Six Sigma–Testing the Process, not the Product


In the last post, I mentioned that the authors Ikel Harry, Ph.D., and Richard Schroeder of the book Six Sigma:  The Breakthrough Management Strategy Revolutionizing the World’s Top Corporation were extolling the value of metrics to be able to reveal the hidden cause “X” of the outcome “Y”.

I wanted to expand this basic concept of Six Sigma by mentioning that the outcome “Y” is what can be observed in the product, so that when you are inspecting a product, you are looking at outcome “Y”.   Obviously, if outcome “Y” contains defects, you want to get rid of them.   But you don’t focus on Six Sigma on changing “Y”.  What you do is you focus on the process “X” which is somehow causing “Y”.

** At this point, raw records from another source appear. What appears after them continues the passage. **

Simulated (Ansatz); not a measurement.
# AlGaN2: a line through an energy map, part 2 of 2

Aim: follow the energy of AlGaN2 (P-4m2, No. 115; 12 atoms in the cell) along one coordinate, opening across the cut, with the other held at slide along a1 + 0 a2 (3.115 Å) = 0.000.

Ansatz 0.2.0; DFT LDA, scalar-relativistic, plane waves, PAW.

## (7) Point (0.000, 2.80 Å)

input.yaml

Sometimes you have to go through a process of elimination, where you end up formulating hypothesis and hypothesis that posits a series of processes as the hidden culprit, only to find that changing them doesn’t make the defects in “Y” go away.  In that way, it’s like if you were in a sculpture class, and the instructor gave you a block of marble and said “carve a copy of this statue of an elephant.”   If you say “I don’t know how to carve an elephant,” he may say, “well, then take the block of marble and chip away everything that isn’t an elephant.”

In a sculpting class, that may not be practical advice, but in the Six Sigma world, proving hypotheses to be false (chipping away those parts that are not the problem) may end up revealing or hinting at those hypotheses that end up being true.

But you will only get to that correct hypothesis by focusing on the various processes that produce the product.   And that is why Six Sigma is said to test the process.    Since you cannot test a process directly, you have to test it indirectly by studying what effect changing it has on the visible product “Y”.

So it is an excellent tool for detection–but only if you first know where to look and what you are looking for!